Friday, August 17, 2007

Cerebus the Aardvark

When I was in high school/early college I collected Cerebus comics, picking up back issues sporadically and regularly reading new issues as they came out monthly. In issue 112/113, Dave Sim ripped into a Christian who passionately tried to share the gospel with him (I think "There REALLY is a hell" was in the letter). He also posted a picture of a self-proclaimed witch. I dropped the series at this point, as my frail new belief couldn't tolerate it. That, and this was the tail end of the wordy "Walking on the Moon" series that lost a lot of his readers. That, and I needed cash for a new jacket.

Many years later, a friend of mine found an issue in the dollar box at a con and gave it to me, and I became curious once again. I went on Ebay and Lone Star and grabbed up the Swords volumes, then all the regular issues, and I've been reading it from the very beginning, in rapid fire succession rather than month-long gaps.

I don't know how to talk about Cerebus without getting gushy about it. Dave Sim is a masterful storyteller and a risk-taking pioneer. Reading it as I am, I am floored by the tightly knit storyline, in which characters and minor ideas from the past continuously have an effect on the story later. Cerebus is both riotously funny and shockingly tragic at times, sometimes turning on a dime from page to page. The ideas and events are thought-provoking, the pacing unprecedented.

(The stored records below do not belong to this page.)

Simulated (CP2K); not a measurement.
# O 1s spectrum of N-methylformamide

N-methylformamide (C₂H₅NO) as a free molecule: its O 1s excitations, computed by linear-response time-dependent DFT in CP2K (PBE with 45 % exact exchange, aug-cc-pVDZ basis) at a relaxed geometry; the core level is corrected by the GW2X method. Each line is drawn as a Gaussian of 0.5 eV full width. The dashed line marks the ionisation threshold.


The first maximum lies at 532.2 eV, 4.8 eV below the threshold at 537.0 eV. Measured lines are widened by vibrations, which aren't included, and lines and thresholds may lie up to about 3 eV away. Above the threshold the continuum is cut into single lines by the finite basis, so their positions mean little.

I'm so glad I picked it up again, and this time through I find Sim's commentary far for enlightening and informative than irritating, particularly his thoughts on the comic industry and creator rights. I can still disagree with his take on religion (his early atheist ponderings eventually developing into monotheist or universalist), but now I can seperate that from my pure enjoyment of this series. That's part of growing up. Thanks Dave.